This paper extends the analysis in the two countries from 2023 to mid-2025, examining subsequent price changes and their drivers, effects on vulnerable people, and public responses.
Findings
- Prices of cereals had increased greatly since early 2020 in both Mali and Sudan, with Sudanese prices rising by many multiples in an economy experiencing hyperinflation. World prices had only a small influence on domestic prices in Mali and Sudan; most clearly seen since mid-2022 after which world cereals prices fell, while those in Mali and Sudan remained high. In both countries, domestic cereal production per person has fallen markedly over the last five or more years. Harvests faltered: in the face of conflict affecting large parts of both countries, farmers struggled to plant, tend and harvest crops — indeed, hundreds of thousands of farmers had been displaced and no longer worked their original farms — while disruptions to trading reduced the incentive to produce a surplus.
- People on low incomes had to economise on food, eating the cheapest foods and often eating less. They had further cut spending on health care and schooling for their children, with many children removed from school entirely. Assets had been sold, loans taken out. Searching for extra income, people had to take on arduous jobs or very low-paid employment, and sometimes both. Only a few options offered good wages, but these also entailed risks: informal gold mining, migration from rural areas to towns and sometimes leaving the country altogether.
- In areas of (active) conflict in Sudan, the situation had become desperate: in parts of Darfur from 2024 onwards famine was declared, while large areas of the rest of Sudan faced a food emergency.
- Public responses — from government, donors and local and international NGOs — were insufficient to alleviate hardship. Most hard-hit households had to cope with whatever resources they and their close families, friends and neighbours could muster.
Policy implications
Options to prevent food prices rising inordinately in Mali and Sudan include:
- Importing more cereals — surprisingly, given harvest failures, there were few increased imports in either country in years of poor harvests. This is puzzling: domestic prices had risen to levels at which imported grains, even after costly transport to the inland markets of Mali and Sudan, would have been cheaper.

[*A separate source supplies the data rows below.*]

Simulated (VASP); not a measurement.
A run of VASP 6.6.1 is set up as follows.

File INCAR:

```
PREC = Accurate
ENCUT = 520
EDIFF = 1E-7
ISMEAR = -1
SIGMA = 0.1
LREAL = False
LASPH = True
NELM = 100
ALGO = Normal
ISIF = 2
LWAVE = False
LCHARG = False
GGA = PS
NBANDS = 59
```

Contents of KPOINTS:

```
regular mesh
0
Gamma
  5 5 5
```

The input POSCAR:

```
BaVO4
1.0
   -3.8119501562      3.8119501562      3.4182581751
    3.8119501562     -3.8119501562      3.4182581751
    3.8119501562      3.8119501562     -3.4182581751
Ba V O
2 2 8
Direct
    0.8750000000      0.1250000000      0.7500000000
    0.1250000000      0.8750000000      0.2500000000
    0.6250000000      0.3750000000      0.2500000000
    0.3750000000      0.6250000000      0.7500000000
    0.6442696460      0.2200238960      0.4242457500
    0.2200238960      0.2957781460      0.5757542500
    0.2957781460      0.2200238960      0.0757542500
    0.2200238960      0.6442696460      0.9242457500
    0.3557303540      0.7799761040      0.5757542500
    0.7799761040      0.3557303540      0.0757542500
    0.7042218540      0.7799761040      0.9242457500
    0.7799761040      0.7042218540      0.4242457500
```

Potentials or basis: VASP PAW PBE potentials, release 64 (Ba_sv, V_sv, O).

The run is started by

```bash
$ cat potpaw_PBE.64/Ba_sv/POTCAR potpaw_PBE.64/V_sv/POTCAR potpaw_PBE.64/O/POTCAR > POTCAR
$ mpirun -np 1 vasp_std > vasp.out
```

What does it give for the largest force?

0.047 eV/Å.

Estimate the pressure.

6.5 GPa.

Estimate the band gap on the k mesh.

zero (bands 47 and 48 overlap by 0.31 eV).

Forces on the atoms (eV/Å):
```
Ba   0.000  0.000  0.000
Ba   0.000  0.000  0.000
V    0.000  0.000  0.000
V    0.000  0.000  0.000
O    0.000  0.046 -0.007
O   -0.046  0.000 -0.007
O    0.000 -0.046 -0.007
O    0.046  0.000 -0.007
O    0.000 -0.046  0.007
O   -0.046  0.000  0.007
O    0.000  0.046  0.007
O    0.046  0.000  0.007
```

- Holding public stocks to cover harvest losses — but neither country held stocks of sufficient size, but a costly option in any case.
- Controlling prices or subsidising prices of staple foods — the former unfeasible, the latter too costly
- Reducing the incidence and severity of harvest failures — for which there are agricultural development options, but these are difficult to fund and implement when large parts of both countries are conflict zones.